Consider, for instance, what happened during the past decade, when Uganda proposed capital punishment and other severe punishments for homosexuality. In 2009, European countries cut aid to Uganda; in 2014, the United States did as well. While the proposed laws eventually passed, capital punishment was dropped, rewritten as “life imprisonment.”

Some scholars and observers have argued that these persecutions result from the ways that developed nations have organized same-sex attraction and gender variation into cultural and political identities — and then internationalized those identities. This postcolonial critique of the internationalization of LGBT rights goes like this. Activists in the global North have branded, categorized and exported “gay,” “lesbian,” “bisexual” or “transgender” identities to parts of the world where everyone’s identities are organized differently around ambitions and desires. By doing so, this argument goes, developed-world activists have essentially placed targets on the backs of individuals with those desires, making them visible in places where they might otherwise have escaped notice.

From this perspective, imposing Western taxonomies of sexuality on nation-states and ethnic groups is what causes those states’ hypervigilance and inclination to prosecute and persecute. The idea is that when same-sex and gender-variant inclinations existed without cultural identities, they were undetectable — and what cannot be detected cannot be punished.

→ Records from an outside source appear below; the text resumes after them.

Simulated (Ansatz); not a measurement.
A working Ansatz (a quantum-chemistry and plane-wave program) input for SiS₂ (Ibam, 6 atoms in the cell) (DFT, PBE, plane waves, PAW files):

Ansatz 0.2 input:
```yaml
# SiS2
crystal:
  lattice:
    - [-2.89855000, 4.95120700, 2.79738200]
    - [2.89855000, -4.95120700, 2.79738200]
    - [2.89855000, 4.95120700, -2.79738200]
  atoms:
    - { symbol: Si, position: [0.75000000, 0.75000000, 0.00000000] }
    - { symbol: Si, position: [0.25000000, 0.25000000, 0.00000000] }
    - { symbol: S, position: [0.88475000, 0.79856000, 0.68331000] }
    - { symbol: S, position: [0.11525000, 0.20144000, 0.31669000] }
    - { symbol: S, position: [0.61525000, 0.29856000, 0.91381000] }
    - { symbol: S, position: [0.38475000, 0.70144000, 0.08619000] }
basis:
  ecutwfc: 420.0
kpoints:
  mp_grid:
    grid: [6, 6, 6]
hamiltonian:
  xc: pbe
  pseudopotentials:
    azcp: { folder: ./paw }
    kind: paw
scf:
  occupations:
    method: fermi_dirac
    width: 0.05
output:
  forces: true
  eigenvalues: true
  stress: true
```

But in many places — including in the United States and Western Europe — gender and sexual diversity were persecuted and prosecuted before LGBT identities emerged or became visible. And ample historical evidence shows us that, even without an empire, societies and their religions can attack sexual and gender diversity.

Articulating LGBT identities is essential, because identities make possible communities — and therefore political organizing, and resistance to that persecution. When the Trump-Pence administration stops counting LGBT citizens, it is a way of saying that LGBT lives do not count — whether in Chechnya, Iran or at home.